Now Khan’s daughter’s face has become part of the first-ever art installation aimed at an audience watching from the sky: American drone pilots.  Two weeks ago, artists spread out a large poster of the girl in Khyber Pakhtunkwwa, the Pakistani province that neighbors North Waziristan. The image on the sprawling poster comes from a photo (below) taken by Pakistani photographer Noor Behram a few hours after the strike on the girl’s home. 

The artists call their project #NotABugSplat, a reference to “bug splat,” drone-pilot lingo for kills.

A girl and her two brothers after surviving a drone strike in August 2010  Noor Behram/ Reprieve

The artist collective, which includes artists from France, Pakistan, and the United States, set up the poster with the help of the British charity Reprieve  and a Pakistani NGO, the Foundation for Fundamental Rights. They hope that the poster will make drone operators empathize with the people who live under their gaze. “We were considering whether to put words in the poster, but decided against it, since the photograph already speaks a thousand words,” one of the members of the collective, who asked to remain anonymous, told Mother Jones, “Her eyes say everything.”

When the artists arrived in Khyber Pakhtunkhwa, they were greeted by “warm, welcoming” villagers, who helped them unfold the gigantic image. The 90-foot by 60-foot poster took an hour and a half to unfurl. At ground level it looked like a bunch of pixels. But once the villagers saw a photo of the image taken by the artists’ own remote-controlled mini-drone, they were ecstatic. 

Unfolding the image #NotABugSplat

Villagers with the poster #NotABugSplat.com

The poster as seen from the artists’ own drone #NotABugSplat

To get a sense of the scale of the poster, it helps to look at the road winding besides it, dotted by miniscule people who are “about the size of bugs”, says one of the artists.

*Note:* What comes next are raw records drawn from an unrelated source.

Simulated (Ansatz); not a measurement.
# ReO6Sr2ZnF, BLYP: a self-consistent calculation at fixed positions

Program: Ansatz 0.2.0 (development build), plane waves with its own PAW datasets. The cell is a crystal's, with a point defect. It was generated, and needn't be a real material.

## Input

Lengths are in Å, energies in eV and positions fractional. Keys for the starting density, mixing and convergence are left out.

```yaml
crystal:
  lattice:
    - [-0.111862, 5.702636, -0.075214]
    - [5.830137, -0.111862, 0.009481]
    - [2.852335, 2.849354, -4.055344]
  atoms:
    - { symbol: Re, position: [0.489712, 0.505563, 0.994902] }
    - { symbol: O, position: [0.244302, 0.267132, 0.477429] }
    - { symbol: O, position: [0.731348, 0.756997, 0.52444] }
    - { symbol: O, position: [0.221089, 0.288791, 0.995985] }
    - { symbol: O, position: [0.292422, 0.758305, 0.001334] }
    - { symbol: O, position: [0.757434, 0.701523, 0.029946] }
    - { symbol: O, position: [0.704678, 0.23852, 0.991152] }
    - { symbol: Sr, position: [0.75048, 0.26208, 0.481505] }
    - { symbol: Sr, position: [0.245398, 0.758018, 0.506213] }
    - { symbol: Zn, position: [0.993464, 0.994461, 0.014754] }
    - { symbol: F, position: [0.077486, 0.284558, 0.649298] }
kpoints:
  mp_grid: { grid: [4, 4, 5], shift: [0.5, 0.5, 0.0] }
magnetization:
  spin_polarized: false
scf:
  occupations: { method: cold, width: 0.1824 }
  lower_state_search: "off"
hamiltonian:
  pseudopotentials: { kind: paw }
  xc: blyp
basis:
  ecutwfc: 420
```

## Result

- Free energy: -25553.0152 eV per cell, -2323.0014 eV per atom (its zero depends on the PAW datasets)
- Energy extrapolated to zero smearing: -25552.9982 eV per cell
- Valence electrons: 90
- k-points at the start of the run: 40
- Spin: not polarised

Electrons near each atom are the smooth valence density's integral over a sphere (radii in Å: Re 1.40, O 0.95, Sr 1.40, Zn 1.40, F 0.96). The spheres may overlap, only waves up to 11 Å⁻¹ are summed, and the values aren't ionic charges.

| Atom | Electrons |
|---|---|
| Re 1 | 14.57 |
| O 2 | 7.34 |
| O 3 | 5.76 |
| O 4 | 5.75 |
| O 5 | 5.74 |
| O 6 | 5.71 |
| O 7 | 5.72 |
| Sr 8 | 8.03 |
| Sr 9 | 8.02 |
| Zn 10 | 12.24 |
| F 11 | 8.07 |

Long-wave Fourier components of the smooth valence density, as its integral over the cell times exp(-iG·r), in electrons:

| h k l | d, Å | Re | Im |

The strike that killed most of the girl’s family also destroyed or badly damaged five other houses, killing at least nine civilians who were part of a community of Afghan refugees that had been there for two decades. The girl and her brothers were taken in by family members on the other side of the Pakistan-Afghanistan border.

More than 100 days have passed since the last American drone strike in Pakistan. The #NotABugSplat artists hope there they won’t have to make any more such posters. “But if the need is there, we will do more,” says the collective.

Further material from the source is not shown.